So I got this groovy new toy

I purchased a SoyaPower soymilk maker and set about making some soy milk which the family pretty much guzzled. Two recipes and two more then we had a jug in the fridge and a heap of okara in the fridge too. The next day I made 4 more batches of milk to make into tofu so you can imagine, the okara was beginning to pile up.

Now I have to talk a sec about my family, I have one milk avoider (excited about the machine and its potential), one who tasted the soymilk and decided it was great, another who drank some didn’t hate it or love it, one who looked at it with concern and tried it determined to dislike it and…the husband who has, to date, disliked all things soy except maybe the rare tofu fried up and sizzled with soy sauce and nutritional yeast. Oh and me, I like soy foods and think adding a little soy to our diet is a good way to improve it not to mention the cost effectiveness of the addition.

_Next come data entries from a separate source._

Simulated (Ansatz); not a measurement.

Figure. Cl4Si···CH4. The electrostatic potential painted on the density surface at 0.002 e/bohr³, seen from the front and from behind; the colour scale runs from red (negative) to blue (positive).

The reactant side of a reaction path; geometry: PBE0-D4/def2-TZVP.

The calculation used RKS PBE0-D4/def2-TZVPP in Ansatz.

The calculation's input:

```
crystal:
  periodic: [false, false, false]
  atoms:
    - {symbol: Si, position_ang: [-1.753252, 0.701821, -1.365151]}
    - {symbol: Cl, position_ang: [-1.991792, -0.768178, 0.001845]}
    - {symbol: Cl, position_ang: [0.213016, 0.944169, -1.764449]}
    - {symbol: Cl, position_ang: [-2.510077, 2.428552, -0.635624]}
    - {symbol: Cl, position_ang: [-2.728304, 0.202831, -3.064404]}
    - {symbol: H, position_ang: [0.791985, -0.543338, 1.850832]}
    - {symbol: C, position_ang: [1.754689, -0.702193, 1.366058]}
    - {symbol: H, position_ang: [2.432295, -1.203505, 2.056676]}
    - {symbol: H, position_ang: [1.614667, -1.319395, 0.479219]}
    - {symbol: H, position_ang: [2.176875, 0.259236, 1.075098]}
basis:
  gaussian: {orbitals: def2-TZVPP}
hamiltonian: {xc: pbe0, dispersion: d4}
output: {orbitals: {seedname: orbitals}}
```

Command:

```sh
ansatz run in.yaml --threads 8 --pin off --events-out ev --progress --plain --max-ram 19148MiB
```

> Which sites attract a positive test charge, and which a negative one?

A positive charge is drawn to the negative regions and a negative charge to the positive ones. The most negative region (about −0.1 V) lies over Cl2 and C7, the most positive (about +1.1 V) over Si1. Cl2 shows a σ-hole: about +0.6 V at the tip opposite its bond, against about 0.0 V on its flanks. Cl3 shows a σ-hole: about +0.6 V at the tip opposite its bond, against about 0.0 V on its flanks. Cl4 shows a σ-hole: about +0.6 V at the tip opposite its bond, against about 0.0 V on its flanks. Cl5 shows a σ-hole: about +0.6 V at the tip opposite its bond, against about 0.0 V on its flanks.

As I was saying though, here I had a heap of okara and all my past dabblings, the reading that I’d done in the distant past, in the recent past, in the here and now had left me with a decided gap in my knowledge about using this food but I didn’t want to throw it away.

I had read, in The Book of Tofu by William Shurtleff and Akiko Aoyagi about traditional uses for okara. They talk about the apprentices being given the okara for exploratory uses and how the dishes produced would be sold door to door. I thought my first attempts should be along the lines of traditional uses mentioned and developed a menu.